San Fran Set To Host Silicon Valley Fashion Week
Silicon Valley Fashion Week is upon us! So get ready for the standard hoodies, sneakers, and the black turtlenecks, right? Wrong! The tech capital of the world is setting out to prove you wrong with a new Silicon Valley Fashion Week. The event is coming to San Francisco this May and the name and concept were thought up by Chris Lindland, the founder and CEO of Betabrand, a San Francisco-based crowdfunding app for fashion that is hosting the shindig. The three-day tech-meets-fashion extravaganza will take place May 12-14 at The Chapel on Valencia Street in San Fran, right in the heart of the Mission District.
“Now and then I encounter fashion shows here and most of them seem to be—I’ll gently say, they’re a little bit like knockoffs of New York,” said Lindland. “And they’re not focused on what San Francisco is so great at, which is specifically technology.”
Unlike the other fashion weeks across the globe in New York, Milan, Paris, or London, each night in San Francisco will center on a different theme. For starters, movement and lighting, “It’s drawing inspiration from the festival world, LED-enabled clothing. If you take a look somewhere like Burning Man, you’ll see some of the most amazing fashion you’ll ever find,” Lindland said. One example Lindland described was “flashback clothing” made entirely from reflective materials, saying of the designs, “They’re actually amazing nightlife-wear.” The 2nd night will focus on “wearables” in the same vein as the Apple Watch, and closing night will feature items from crowdfunded fashion designers.
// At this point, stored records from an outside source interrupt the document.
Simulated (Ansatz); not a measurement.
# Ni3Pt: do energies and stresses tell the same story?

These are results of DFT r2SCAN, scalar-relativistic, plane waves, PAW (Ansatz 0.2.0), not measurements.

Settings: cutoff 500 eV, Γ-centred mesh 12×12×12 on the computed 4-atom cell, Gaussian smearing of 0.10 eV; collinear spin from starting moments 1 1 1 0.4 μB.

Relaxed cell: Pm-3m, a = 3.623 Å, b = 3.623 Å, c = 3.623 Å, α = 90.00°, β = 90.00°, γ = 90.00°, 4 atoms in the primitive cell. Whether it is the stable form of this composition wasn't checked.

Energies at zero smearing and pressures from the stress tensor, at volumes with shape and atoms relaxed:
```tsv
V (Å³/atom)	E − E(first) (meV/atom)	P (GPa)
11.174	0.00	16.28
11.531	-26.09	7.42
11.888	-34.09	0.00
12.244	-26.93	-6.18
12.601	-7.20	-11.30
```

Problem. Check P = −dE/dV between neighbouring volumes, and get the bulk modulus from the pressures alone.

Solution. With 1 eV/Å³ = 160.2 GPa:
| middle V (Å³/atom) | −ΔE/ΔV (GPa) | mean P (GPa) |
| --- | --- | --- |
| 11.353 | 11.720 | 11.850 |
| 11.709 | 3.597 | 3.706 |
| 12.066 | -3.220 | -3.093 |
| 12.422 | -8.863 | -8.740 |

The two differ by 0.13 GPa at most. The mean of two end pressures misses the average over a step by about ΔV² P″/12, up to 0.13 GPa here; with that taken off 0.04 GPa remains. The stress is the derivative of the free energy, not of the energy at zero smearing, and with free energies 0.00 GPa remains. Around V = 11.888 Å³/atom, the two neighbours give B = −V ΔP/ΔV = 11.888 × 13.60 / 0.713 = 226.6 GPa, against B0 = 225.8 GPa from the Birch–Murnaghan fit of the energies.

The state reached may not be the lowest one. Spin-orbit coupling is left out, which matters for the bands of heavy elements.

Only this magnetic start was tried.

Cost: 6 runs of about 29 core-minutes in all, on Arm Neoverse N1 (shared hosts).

To keep with the overall tech theme though, Betabrand will use drones instead of models. “It’s not a novelty,” Lindland explained. “The clothing kind of flutters and dances in the wind and does things humans can’t. I’m not kidding, the clothing enchants you.”
Lindland noted that San Francisco is known as a fashion “backwater” when it shouldn’t be. California is home to many classic American brands like Levi’s and Gap. “It may sound awkward that Silicon Valley is having fashion week, but the reality is that “wearables” are very much affecting people’s identity,” Lindland added.